We stopped once more for some good food at a rest stop, and then made our final leg of the journey. The scenery continued to be beautiful, yet interesting as the environment kept changing slightly different between islands.



Near the end things got more challenging, with the road cutting through the middle of an island rather than around. But then we made it to final bridge, which dwarfed all the other bridges. To reach the road we took a spiraling on-ramp build specifically for bicycles, breaking above the trees and over the water. The trail framed the bridge and its unbelievable scale! After cycling for what seemed like maybe a half hour we were rewarded with possibly the most fun snaking downhill of the whole ride, ending the ride on a fun note!

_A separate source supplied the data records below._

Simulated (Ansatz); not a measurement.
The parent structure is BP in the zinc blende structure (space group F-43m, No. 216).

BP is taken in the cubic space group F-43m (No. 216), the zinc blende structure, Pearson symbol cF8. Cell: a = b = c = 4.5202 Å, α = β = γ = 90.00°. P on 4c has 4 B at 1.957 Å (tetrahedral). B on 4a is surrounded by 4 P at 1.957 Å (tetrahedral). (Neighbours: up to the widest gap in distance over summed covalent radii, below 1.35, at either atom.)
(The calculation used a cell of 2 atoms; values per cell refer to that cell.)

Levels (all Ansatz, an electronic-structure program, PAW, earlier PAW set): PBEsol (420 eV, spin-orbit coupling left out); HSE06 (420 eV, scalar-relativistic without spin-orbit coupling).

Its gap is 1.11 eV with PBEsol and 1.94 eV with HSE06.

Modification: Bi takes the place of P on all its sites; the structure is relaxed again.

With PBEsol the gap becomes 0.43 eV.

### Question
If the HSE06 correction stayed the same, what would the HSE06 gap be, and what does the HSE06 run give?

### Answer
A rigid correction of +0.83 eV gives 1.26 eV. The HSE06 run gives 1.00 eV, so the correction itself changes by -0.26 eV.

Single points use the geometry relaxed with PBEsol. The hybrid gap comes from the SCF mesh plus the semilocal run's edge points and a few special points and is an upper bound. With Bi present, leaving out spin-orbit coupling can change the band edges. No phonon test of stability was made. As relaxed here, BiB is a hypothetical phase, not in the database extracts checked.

Having arrived in Imabari, we peddled into town, dropped our bikes off, and walked to the hotel where we ate a good dinner and met up with the rest of the group.







The next morning I woke up early, said goodbye to everyone, and caught a train to the nearby city of Matsuyama. I figured if I had made it all the way to Shikoku I might as well check out some of the sights! The main item on my time constrained agenda was visiting the ‘original’ onsen.

Tom Waters joined me, a Colorado ALT who studied abroad in Australia with my sister Maria! The world is truly a small place. We caught a fun cable car to the onsen on the outskirts of the city. At the end of a small shopping arcade stood the famous Dogo Onsen. Having over a thousand year history, it is considered the first hot spring in Japan. And for Ghibli fans, this building might look familiar since it is featured in the Miyazaki movie Spirited Away.


Apart from the main bath and relaxation areas, the building also has a separate quarters for the emperor's private use. While in theory it could be used by the emperor upon his visit, it is mainly a tourist attraction. We took the brief tour of the private quarters ourselves. We also stopped by a third floor corner room which was frequently used by the famous Japanese author Natsume Soseki. His book Botchan, is one of Japan's most famous modern literary works. While I have not read it myself, the psuedo-autobiographical nature of the synopsis feels reminiscent of James Joyce's Portrait of the Artist.

The onsen itself was large, surprisingly deep, and quite hot. Relative to some more modern bathhouses, the amenities were rather sparse. Dogo is notable for serving tea out of rather uniquely shaped cups. So between the large stone pool and post-bath tea, the onsen experience was exactly the R&R we needed after our cycling journey the day before.





After the onsen, Tom and I noticed we had a bit of time before needing to catch our trains, so we power toured Matsuyama castle. It was possibly the most impressive castle I have visited in Japan. Much of the building is still original, which is rare for Japan as most of the castles had been destroyed due to fire, acts of god, or war. The castle complex is also massive, so much so we had to take a chairlift up the mountain to reach it. The castle has a stellar view of the sprawling city of Matsuyama, and a strong collection of artifacts.

A funny little story was during our time at the onsen we ran into a tour group, who we once again saw at the castle. I guess we were touristing right if we were ahead of the actual tour groups. They were a fun group of guys, and we had a good laugh after running into each other three times in town.



I wish I could have allocated more time to Shikoku, there seemed to be a lot happening in Matsuyama alone. Alas I had to get back to work the next day, so I hopped on a series of trains and made it back to Tottori that night.